My first phone intersected with my first love. They both happened at roughly the same time and changed me in ways I believe to be irreparable. I've written about her before, sparse on the details though. Her name was Hannah, and the roughly one hundred and fifty other girls I've been with since her feel like I'm chasing the dragon of that first pure, unadulterated love. That first love which defines the beginning of adolescence. That awkward phase between being a functional adult member of society, and youth. A lot of the times I wonder. If everything with her worked out the way it should've worked out, how would I turn out? I'm attractive now, because of her leaving me and never feeling like I'd be enough. I have my issues now, because of her leaving me and engraining a sense of paranoia and fear of the womanly figure to the point where I actively avoid girls in my everyday life.
My first love intersected with my first phone. I've never written about her before so I'll go heavy on the details. My first phone was a Oneplus 7 Pro with the gorgeous colour-shifting blue back and stupidly-fun popup front camera which also had the benefit of the screen being pure, free from any notch or cutout. She was also stupid fast, I believe at one point she was the fastest phone. I miss her as I feel like every phone I've looked at after her has been a cheap imitation or I've needed to compromise on features. I was spoiled with it. An object of perfection as my first, and those overwhelming feelings of joy it brought me I'll never be able to attain again.
My second phone intersected with my second love. Second love, as in, the second girl I've ever loved. As cruel as it may sound, the one hundred and fifty are just a number free of emotional connection to me. I've never written about her before. Kseniia was her name. She was from Ukraine and moved to my little desert town because of the war over there. A year older than me, but vastly more mature yet carefree. She was tall and athletic. One hundred and ninety centimeters tall and she did track and field. Extremely intelligent too. Probably the smartest person I've ever had the luxury of knowing. She was a year older than me, yet skipped the entirety of high school and triple majored at the university. For the first time since Hannah, I felt that warm obsession of love. And it is that obsession which created uncertainty and fear within me. That fear of never being enough led to me never talking to her again after that perfect second date but loving her so strongly, so obsessively.
My second love intersected with my second phone. Even though they're technically two phones, I still count them as one. This is because they're the exact same model, a Sony Xperia 5 III. Sleek and elegant. Black and rectangular. Similar to the Oneplus by having an unmarred screen, the front camera cleverly hidden within the top bezel. It had more features than the Oneplus did, an sd card slot and a top-mounted headphone jack, as well as much better cameras. It's the phone I still carry, even though it's replacement is soon arriving. A replacement I both long for and fear.

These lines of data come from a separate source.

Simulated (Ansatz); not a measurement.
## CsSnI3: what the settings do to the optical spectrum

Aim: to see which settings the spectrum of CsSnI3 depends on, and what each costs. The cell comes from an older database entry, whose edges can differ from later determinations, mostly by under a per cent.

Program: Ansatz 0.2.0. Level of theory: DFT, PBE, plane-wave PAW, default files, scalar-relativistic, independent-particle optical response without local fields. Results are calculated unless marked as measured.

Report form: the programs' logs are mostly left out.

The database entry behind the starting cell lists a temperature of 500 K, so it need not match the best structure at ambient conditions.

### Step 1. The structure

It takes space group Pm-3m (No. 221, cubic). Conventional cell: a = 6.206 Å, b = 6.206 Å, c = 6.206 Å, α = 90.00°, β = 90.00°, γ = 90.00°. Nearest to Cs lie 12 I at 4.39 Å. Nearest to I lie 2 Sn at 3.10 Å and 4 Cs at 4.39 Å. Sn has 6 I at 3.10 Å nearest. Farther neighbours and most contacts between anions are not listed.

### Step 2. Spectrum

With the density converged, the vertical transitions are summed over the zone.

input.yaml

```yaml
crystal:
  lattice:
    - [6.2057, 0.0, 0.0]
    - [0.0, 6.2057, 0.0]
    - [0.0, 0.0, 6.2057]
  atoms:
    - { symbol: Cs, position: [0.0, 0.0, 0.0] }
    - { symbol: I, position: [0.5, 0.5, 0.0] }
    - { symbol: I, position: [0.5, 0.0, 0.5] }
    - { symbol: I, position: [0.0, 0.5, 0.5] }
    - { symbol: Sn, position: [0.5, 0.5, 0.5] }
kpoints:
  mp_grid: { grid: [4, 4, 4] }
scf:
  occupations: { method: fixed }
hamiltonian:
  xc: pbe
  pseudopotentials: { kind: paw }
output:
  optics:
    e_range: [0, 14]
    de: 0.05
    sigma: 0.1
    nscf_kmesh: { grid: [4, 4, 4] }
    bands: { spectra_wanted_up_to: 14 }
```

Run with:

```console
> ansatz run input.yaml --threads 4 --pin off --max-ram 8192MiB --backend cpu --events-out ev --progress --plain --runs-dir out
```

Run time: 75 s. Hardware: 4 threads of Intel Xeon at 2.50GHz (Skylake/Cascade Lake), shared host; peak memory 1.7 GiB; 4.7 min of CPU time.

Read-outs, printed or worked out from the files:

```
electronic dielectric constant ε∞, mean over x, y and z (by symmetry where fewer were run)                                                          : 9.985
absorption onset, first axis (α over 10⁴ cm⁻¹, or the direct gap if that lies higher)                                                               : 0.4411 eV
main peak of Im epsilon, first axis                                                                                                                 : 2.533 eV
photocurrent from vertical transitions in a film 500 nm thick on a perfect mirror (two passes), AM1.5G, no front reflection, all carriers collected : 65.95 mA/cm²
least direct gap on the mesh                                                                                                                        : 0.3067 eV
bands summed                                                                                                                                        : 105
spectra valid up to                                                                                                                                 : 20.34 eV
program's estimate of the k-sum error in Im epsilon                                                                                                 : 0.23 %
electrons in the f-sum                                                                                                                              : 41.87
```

My third love will intersect with my third phone. I'm sure of it. I fear it. I fear them both. I fear the woman I love now, Mika, because I love her so strongly it feels like the love I had for Hannah and Kseniia but tenfold all over again. She loves me too. I'm sure of it. She fears me too, for the same reasons I fear her. I'm her unanswered question. I am perfection to her, as she is perfection to me. Yet, we've never been together. Never officially so. We've been each-other's singular person, soulmate even, yet never labeled.
What are we? Some questions are left unanswered and stick with you for four years.
My third phone will intersect with my third love. It's an Oppo Find X9 Pro. Imported from Hong Kong, I've dropped a band on it. Every review I've seen treats it as the greatest android phone available right now, exceeding Samsung and Apple and all the big names. I have high expectations from it, but I also know I'll miss my headphone jack and my sd card slot and my pristine, unblemished screen.
I call myself a man without fear, the truth is I've spent every moment of my life since my first in fear that I've simply gotten used to the feeling.